From: Vlastimil Babka <vbabka@suse.cz>
To: Alexei Starovoitov <alexei.starovoitov@gmail.com>, bpf@vger.kernel.org
Cc: andrii@kernel.org, memxor@gmail.com, akpm@linux-foundation.org,
peterz@infradead.org, bigeasy@linutronix.de, rostedt@goodmis.org,
houtao1@huawei.com, hannes@cmpxchg.org, shakeel.butt@linux.dev,
mhocko@suse.com, willy@infradead.org, tglx@linutronix.de,
jannh@google.com, tj@kernel.org, linux-mm@kvack.org,
kernel-team@fb.com
Subject: Re: [PATCH bpf-next v8 6/6] bpf: Use try_alloc_pages() to allocate pages for bpf needs.
Date: Tue, 18 Feb 2025 16:36:53 +0100 [thread overview]
Message-ID: <fb983185-a577-405e-8fb4-b506d894cec5@suse.cz> (raw)
In-Reply-To: <20250213033556.9534-7-alexei.starovoitov@gmail.com>
On 2/13/25 04:35, Alexei Starovoitov wrote:
> From: Alexei Starovoitov <ast@kernel.org>
>
> Use try_alloc_pages() and free_pages_nolock() for BPF needs
> when context doesn't allow using normal alloc_pages.

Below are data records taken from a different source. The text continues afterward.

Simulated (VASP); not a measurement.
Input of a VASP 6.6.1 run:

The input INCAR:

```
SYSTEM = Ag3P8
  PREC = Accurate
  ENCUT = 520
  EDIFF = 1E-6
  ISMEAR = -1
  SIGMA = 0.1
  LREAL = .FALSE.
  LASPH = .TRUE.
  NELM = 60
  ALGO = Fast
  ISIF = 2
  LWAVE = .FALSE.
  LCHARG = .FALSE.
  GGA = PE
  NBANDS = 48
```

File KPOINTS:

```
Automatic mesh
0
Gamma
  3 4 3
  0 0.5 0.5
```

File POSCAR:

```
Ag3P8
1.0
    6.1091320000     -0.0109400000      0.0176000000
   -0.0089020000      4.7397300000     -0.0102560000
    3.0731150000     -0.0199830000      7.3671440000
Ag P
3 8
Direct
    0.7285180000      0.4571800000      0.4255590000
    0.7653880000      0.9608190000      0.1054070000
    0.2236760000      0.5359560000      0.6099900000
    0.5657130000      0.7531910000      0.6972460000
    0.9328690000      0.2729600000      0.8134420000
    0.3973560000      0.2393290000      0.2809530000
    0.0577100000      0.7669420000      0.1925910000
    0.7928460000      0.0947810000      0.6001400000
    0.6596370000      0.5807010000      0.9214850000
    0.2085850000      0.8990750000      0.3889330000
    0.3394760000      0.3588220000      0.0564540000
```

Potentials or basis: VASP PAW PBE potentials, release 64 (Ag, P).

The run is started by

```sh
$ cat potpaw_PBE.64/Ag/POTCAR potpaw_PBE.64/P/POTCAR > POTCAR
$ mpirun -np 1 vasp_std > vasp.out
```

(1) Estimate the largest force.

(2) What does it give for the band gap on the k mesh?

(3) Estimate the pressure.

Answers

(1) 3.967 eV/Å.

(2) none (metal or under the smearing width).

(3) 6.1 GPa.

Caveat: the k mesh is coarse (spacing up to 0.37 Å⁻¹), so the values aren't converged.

> This is a prerequisite for further work.
>
> Signed-off-by: Alexei Starovoitov <ast@kernel.org>
> ---
> include/linux/bpf.h | 2 +-
> kernel/bpf/arena.c | 5 ++---
> kernel/bpf/syscall.c | 23 ++++++++++++++++++++---
> 3 files changed, 23 insertions(+), 7 deletions(-)
>
> diff --git a/include/linux/bpf.h b/include/linux/bpf.h
> index f3f50e29d639..e1838a341817 100644
> --- a/include/linux/bpf.h
> +++ b/include/linux/bpf.h
> @@ -2348,7 +2348,7 @@ int generic_map_delete_batch(struct bpf_map *map,
> struct bpf_map *bpf_map_get_curr_or_next(u32 *id);
> struct bpf_prog *bpf_prog_get_curr_or_next(u32 *id);
>
> -int bpf_map_alloc_pages(const struct bpf_map *map, gfp_t gfp, int nid,
> +int bpf_map_alloc_pages(const struct bpf_map *map, int nid,
> unsigned long nr_pages, struct page **page_array);
> #ifdef CONFIG_MEMCG
> void *bpf_map_kmalloc_node(const struct bpf_map *map, size_t size, gfp_t flags,
> diff --git a/kernel/bpf/arena.c b/kernel/bpf/arena.c
> index 0975d7f22544..8ecc62e6b1a2 100644
> --- a/kernel/bpf/arena.c
> +++ b/kernel/bpf/arena.c
> @@ -287,7 +287,7 @@ static vm_fault_t arena_vm_fault(struct vm_fault *vmf)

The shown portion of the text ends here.